We have known that if $X$ is a Banach space and $\sum_{n=0}^{\infty}x_n$ is an absolutely convergent series in $X$ then $\sum_{n=0}^{\infty}x_n$ is a convergent series. Moreover, we have $$ (*)\quad \left\|\sum_{n=0}^{\infty}x_n\right\|\leq\sum_{n=0}^{\infty}\|x_n\| $$ by the continuity of $\|.\|$ on $X$. My own question is that if we replace $\|.\|$ by a seminorm that is a functional $f$ satisfying
$f(\lambda x)=|\lambda|f(x) \quad \forall \lambda\in\mathbb{R}, \forall x\in X$
$f(x+y)\leq f(x)+f(y) \quad \forall x,y\in X$
thẹn whether the inequality (*) still holds?

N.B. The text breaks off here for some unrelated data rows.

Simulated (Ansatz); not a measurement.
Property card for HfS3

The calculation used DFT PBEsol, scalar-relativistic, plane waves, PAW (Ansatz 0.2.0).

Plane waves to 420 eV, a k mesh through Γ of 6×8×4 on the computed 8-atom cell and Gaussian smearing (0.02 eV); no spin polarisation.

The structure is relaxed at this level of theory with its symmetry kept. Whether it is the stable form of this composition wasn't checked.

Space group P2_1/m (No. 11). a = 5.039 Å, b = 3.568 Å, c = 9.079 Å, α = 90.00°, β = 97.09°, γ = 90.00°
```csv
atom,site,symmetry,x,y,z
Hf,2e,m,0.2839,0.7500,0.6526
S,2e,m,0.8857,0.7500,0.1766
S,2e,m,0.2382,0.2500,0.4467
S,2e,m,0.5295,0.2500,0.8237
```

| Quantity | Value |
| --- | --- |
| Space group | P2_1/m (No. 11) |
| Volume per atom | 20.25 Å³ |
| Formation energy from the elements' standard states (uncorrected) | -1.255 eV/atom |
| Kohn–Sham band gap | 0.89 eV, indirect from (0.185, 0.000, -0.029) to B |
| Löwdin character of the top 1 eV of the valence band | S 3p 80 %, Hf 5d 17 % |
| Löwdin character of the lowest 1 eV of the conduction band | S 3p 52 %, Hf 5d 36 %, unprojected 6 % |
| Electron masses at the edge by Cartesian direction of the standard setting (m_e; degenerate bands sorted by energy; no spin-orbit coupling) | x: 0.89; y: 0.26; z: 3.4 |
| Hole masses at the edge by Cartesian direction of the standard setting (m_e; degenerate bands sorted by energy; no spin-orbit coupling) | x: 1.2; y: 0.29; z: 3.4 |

My attemption. We can use Zabreiko's lemma (Zabreiko's Lemma) to give the solution for this question by construct a discontinuous seminorm on a Banach space. But I would like to construct explicit Banach space $X$, discontinuous seminorm $p$, and an absolutely convergent series $\sum_{n=0}^{\infty}x_n$ on $X$ satisfying $$ p\left(\sum_{n=0}^{\infty}x_n\right)>\sum_{n=0}^{\infty}p(x_n). $$ Thank you for all helping and comments.